George Saunders' Vigil: A Ghostly Morality Play on Climate Guilt
Saunders' Vigil: Climate Morality Play Falls Flat

George Saunders makes his long-awaited return to the literary stage with Vigil, his first novel since the Booker Prize-winning triumph of Lincoln in the Bardo back in 2017. Once again, readers find themselves transported to that peculiar liminal space between existence and oblivion, where the boundaries between comedy and tragedy, moral inquiry and narrative experimentation blur into spectral uncertainty.

The Unrepentant Oil Tycoon's Final Hours

At the heart of this contemporary morality play lies KJ Boone, a postwar industrialist who has built his fortune through fossil fuels and climate denial. As he approaches his final moments, Boone remains remarkably untroubled by self-reflection, seemingly destined to exit the world with the same arrogant certainty that characterised his life's work. "A steady flow of satisfaction, even triumph, coursed through him, regarding all he had managed to see, cause and create," Saunders writes of his protagonist's final state of mind.

Ghostly Interventions and Moral Quandaries

Enter Jill Blaine, our spectral narrator and death doula who has guided hundreds of souls through their final transitions. Blaine faces her most challenging assignment yet with Boone, whose unrepentant nature and certainty about his exemption from ordinary moral considerations create a profound dilemma. What is the doula's role here: to comfort the dying man, or correct the moral record? When does mercy become complicity? These questions haunt the narrative as much as the ghosts themselves.

The novel inevitably invites comparison to Dickensian morality tales, particularly A Christmas Carol, with its crotchety protagonist and ghostly visitations. Yet Saunders subverts this tradition in crucial ways. Unlike Scrooge, Boone cannot redeem himself with simple gestures of generosity. His damage is planetary in scale, and readers watch with the expectation that cosmic justice will prevail. That expectation becomes our vigil – our shared watch for some form of retribution.

Structural Violence Versus Personal Villainy

Saunders explores the limitations of personalising systemic problems through Boone's family dynamics. We encounter his sneering daughter, who has "recovered from her brief, friend-induced flirtation with libtarditude," and his cowed wife, both orbiting the gravitational pull of Boone's personality. By the novel's conclusion, there remains little doubt about his nature: "a bully, a ruiner, an unrepentant world-wrecker."

Yet herein lies the novel's central tension. Vigil presents what amounts to a vigilantist fantasy – the notion that identifying and eliminating the right corporate monsters might somehow balance the moral ledger. Saunders seems to recognise the futility of this approach, acknowledging that billionaires and CEOs make excellent villains but that cutting one down merely allows others to sprout in their place, creating an economic hydra. The real monstrosity, the novel suggests, lies in structural violence that is pervasive and monstrously ordinary.

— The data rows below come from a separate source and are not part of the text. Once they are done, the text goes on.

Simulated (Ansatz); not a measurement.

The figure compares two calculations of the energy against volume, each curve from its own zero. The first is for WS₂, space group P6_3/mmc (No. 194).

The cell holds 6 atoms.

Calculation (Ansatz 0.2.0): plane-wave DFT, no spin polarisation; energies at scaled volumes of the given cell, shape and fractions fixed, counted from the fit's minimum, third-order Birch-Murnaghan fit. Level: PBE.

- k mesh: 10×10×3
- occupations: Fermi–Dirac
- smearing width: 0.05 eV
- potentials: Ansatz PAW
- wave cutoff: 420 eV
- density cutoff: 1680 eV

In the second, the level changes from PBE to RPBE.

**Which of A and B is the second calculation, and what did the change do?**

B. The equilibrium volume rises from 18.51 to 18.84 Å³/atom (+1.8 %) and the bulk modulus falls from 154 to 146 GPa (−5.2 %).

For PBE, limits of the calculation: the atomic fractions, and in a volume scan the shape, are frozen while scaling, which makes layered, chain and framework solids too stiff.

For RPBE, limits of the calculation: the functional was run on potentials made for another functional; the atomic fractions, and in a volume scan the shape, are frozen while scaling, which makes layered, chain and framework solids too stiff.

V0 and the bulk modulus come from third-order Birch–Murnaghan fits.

The More Compelling Spectral Presence

Interestingly, the most compelling character proves to be Jill Blaine herself. In her role as death doula to 343 charges, she has systematically forgotten her own past, her violent end, even her name. The sounds of a wedding celebration next door to Boone's deathbed begin to unravel her careful amnesia, forcing her to confront her own love story and its tragic conclusion. Somewhere in a lonely attic, the doula's own wedding dress moulders away, a poignant symbol of personal history sacrificed to professional duty.

This exploration of self-erasure and professional detachment represents where Saunders' ghosts achieve their most persuasive work – not as blunt moral instruments, but as unfinished souls grappling with their own unresolved histories. The contrast with Lincoln in the Bardo becomes particularly revealing here. Where that earlier novel narrowed history to the intimate calamity of Abraham Lincoln holding his dead son, Vigil struggles to achieve similar specificity.

When Innovation Becomes Convention

Unfortunately, the very elements that felt fresh and anarchic in Saunders' Booker-winning novel have begun to harden into convention. The polyphonic chatter, Beckettian riddling, and bawdy ghostly humour (Saunders maintains his affection for gassy spectres and phantom faeces) now risk feeling like a repertoire of established tricks rather than genuine innovation.

What once felt like radical narrative experimentation now occasionally registers as gimmickry, particularly when deployed in service of what amounts to a morality lesson for contemporary readers. There's a certain frustration in being trapped within someone else's moral framework – what the novel itself might term "a readerly Bardo" – where the spectral shenanigans sometimes distract from rather than deepen the philosophical inquiry.

Ultimately, Vigil represents both a continuation and a diminution of Saunders' distinctive literary project. While it grapples with urgent contemporary concerns about climate responsibility and corporate accountability, it struggles to escape the gravitational pull of its own protagonist's villainy. The novel circles important ideas about structural violence and personal responsibility but never quite achieves the transcendent human connection that made Lincoln in the Bardo so remarkable. Saunders remains a writer of formidable talent and moral seriousness, but in Vigil, the magic feels somewhat diminished, the ghosts more familiar, and the moral landscape less surprising than we might have hoped.